More of the same... and a bit extra, I expect
You will have delivered your annual motivational speech to the troops, mentally registering the ratio of keen to comatose, but nevertheless enduring to the bitter end.
You will have enrolled a few children who appeared out of the blue and your heart will have sunk when you realised that you have a problem with numbers at various stages.
You will have passed the huge pile of mail through your hands at least once, trying desperately to convince yourself that more of it could be filed straight into the bin.
You will have regretted that you did not make more inroads into the Standards and Quality Report before the holidays.
One thing about working in education is that it keeps you on your toes in terms of translating government initiatives into action on the ground, and this year will be no different.
We have done as much of the business as we could in Dyce Primary on the Additional Support for Learning Act. What we would like now is the detail of how it will work at school level.
I have never seen a co-ordinated support plan but I hear it could be a record of needs, an individualised educational programme or personal learning programme, a behaviour support programme and a health care plan rolled into one.
The scary bit is that the school will be responsible for getting the various agencies around the table initially and whenever a review meeting is requested. Past problems of trying to work round the educational psychologist’s diary will pale into insignificance. It sounds like a lot of work.
I was beginning to feel that I was in an emperor’s new clothes situation over A Curriculum for Excellence, so I was relieved to see reference to “some concerns about the transitional phase from aspirational document to implementation” in a letter from Harry Blee (TES Scotland, July 1). So it wasn’t just me.

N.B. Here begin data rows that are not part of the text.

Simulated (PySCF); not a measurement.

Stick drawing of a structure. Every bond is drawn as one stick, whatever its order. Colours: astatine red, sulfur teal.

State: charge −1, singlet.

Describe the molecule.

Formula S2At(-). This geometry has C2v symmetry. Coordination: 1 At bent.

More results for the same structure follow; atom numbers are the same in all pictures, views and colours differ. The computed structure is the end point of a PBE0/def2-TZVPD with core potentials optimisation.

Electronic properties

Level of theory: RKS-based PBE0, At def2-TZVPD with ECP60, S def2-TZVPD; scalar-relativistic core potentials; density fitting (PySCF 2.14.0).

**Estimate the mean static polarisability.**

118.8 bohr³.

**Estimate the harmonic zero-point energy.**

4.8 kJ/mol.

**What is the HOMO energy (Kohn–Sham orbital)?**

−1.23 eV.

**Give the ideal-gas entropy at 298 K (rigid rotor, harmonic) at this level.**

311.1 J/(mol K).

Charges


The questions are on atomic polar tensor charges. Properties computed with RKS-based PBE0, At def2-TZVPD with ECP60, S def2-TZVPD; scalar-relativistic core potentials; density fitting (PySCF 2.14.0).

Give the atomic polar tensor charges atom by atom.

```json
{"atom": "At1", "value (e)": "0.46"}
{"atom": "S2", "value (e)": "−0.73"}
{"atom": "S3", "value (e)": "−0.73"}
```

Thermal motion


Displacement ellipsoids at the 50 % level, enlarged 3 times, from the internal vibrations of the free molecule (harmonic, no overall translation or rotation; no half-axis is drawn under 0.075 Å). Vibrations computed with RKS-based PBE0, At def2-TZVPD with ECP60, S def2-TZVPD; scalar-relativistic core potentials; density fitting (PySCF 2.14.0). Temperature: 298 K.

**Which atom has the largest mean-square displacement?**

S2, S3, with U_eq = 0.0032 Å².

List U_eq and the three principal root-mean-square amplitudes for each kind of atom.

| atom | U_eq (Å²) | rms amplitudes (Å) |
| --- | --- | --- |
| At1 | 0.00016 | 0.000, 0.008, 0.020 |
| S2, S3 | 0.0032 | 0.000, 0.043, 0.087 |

I felt compelled to include action on implementation of the document in this year’s school development plan but decided to be even vaguer than usual when describing the agreed actions, as I did not know where to start.
This will give me breathing space and hopefully someone cleverer than I will come up with brilliant ideas, with no workload implications, which I can pinch.
Anticipating the roll-out of new community schools has been like waiting for Godot. I read from the latest high quality glossy on Changing Children’s Services that we are to prepare ourselves again for the extension of this approach. I am not sure where to focus practical preparation. I have decided to settle for imagining what it might be like, although I hear that becoming a new community school creates a lot of work for the head.
Dyce Primary is not in an area of social deprivation, so I think a low level of excitement over the benefits of integrated children’s services will suffice.
At first, I naively thought that the move to single status by local authorities had little to do with schools, but then I realised that it will impact on us quite significantly. An approach to restructuring which will affect the jobs of people in education from director down to children’s escort is bound to have repercussions.
Heads have been informed that the job of our immediate line manager is to change. That can mean only one thing: delegation. I anticipate much more work for us in the recruitment and selection process and in the procedures for exclusion from school. We will probably be phoning around headteacher colleagues ourselves in the event of a pupil requiring a second start. It could be the end of many beautiful friendships.
It looks like a year ahead for me of diarising, plagiarising, hypothesising and fraternising.